Reacting to the breaking news, Rita Ahmad from the Palestinian-led BDS movement said:
This momentous court ruling is a decisive victory for freedom of expression, for human rights defenders, and for the BDS movement for Palestinian freedom, justice and equality. It confirms a 2016 European Union position defending the right to call for BDS against Israel to achieve Palestinian rights under international law.
This is a major legal blow to Israel’s apartheid regime and its anti-BDS lawfare. At Israel’s behest, European governments, especially in France and Germany, have fostered an ominous environment of bullying and repression to silence Palestine solidarity activists.
The ECHR decision comes at a time of widespread condemnations of Israel’s plans to formally annex large swathes of the occupied Palestinian territory. In response to these plans and to Israel’s ongoing “apartheid regime” and “de facto annexation,” Palestinian civil society has reminded states of their obligations to adopt “lawful countermeasures,” including a ban on “arms trade and military-security cooperation with Israel” and on trade with Israel’s illegal settlements.
In 2009 and 2010, eleven activists in France had participated in peaceful protests inside supermarkets calling for a boycott of Israeli goods in solidarity with the Palestinian struggle for freedom, justice and equality. They were convicted by French courts of “incitement to discrimination.”
Rita Ahmad said:
At a time when European citizens, inspired by the Black Lives Matter uprising in the US, are challenging the ugly legacy of European colonialism, France, Germany and other EU countries must end their racist repression of human rights defenders campaigning for Palestinian human rights and for an end to Israeli apartheid.
Europe is deeply complicit in Israel’s occupation, siege of Gaza and slow ethnic cleansing of Indigenous Palestinians in Jerusalem, the Jordan Valley and elsewhere. For as long as this complicity continues, BDS campaigns will too.
We salute Palestine solidarity activists in France who, despite the prevalent anti-Palestinian repression, have effectively campaigned against Israeli apartheid and against corporations that are complicit in its war crimes against Palestinians, including AXA, Veolia and Orange.

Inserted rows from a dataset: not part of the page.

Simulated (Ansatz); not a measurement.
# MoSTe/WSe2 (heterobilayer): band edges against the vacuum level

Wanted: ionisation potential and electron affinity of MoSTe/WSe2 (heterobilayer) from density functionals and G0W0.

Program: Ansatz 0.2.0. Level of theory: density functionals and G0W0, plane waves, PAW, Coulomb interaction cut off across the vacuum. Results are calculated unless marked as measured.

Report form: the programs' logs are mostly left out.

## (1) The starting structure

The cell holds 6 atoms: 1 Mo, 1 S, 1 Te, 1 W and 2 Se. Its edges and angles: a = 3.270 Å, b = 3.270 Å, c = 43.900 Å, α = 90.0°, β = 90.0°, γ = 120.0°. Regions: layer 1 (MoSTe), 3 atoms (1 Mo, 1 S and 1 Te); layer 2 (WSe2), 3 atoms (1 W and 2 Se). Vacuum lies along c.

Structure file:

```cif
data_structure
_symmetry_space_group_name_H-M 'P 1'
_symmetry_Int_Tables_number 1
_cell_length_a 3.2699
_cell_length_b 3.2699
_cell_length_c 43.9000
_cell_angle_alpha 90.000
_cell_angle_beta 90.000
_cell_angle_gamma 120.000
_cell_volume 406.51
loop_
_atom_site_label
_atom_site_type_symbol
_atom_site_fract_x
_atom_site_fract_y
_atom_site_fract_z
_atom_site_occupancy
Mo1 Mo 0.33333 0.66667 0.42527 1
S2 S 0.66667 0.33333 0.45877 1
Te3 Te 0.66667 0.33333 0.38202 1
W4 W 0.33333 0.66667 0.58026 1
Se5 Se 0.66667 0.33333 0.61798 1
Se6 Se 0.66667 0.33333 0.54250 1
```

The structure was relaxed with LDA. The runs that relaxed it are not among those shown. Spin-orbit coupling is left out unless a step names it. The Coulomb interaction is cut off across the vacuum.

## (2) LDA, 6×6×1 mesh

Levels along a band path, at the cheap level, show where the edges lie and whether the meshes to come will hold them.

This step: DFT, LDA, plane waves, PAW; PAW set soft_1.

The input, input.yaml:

The Palestinian BDS National Committee is the largest coalition in Palestinian society and the leader of the global, nonviolent BDS movement for Palestinian freedom, justice and equality. The BDS movement rejects all forms of racism and racial discrimination.
Background to the lawsuit (source: ECHR website):
Baldassi and Others v. France (nos. 15271/16, 15280/16, 15282/16, 15286/16, 15724/16, 15842/16, and 16207/16)
The eleven applicants are: Mr Jean-Michel Baldassi, Mr Henri Eichholtzer, Ms Aline Parmentier, Ms Sylviane Mure, Mr Nohammad Akbar, Mr Maxime Roll, Ms Laila Assakali, Mr Yahya Assakali, Mr Jacques Ballouey, Ms Habiba El Jarroudi, and Ms Farida Sarr-Trichine. The applicants are all French nationals, apart from Mr Nohammad Akbar and Ms Habiba El Jarroudi, who are Afghan and Moroccan nationals respectively. Mr Eichholtzer and Ms Parmentier live in Habsheim and Zillisheim respectively. Mr Jacques Ballouey lived in Mulhouse, as did the other applicants.
The cases concern the complaint by activists in the Palestinian cause about their criminal conviction for incitement to economic discrimination, on account of their participation in actions for boycotting products imported from Israel as part of the campaign “BDS : Boycott, Divestment and Sanctions”.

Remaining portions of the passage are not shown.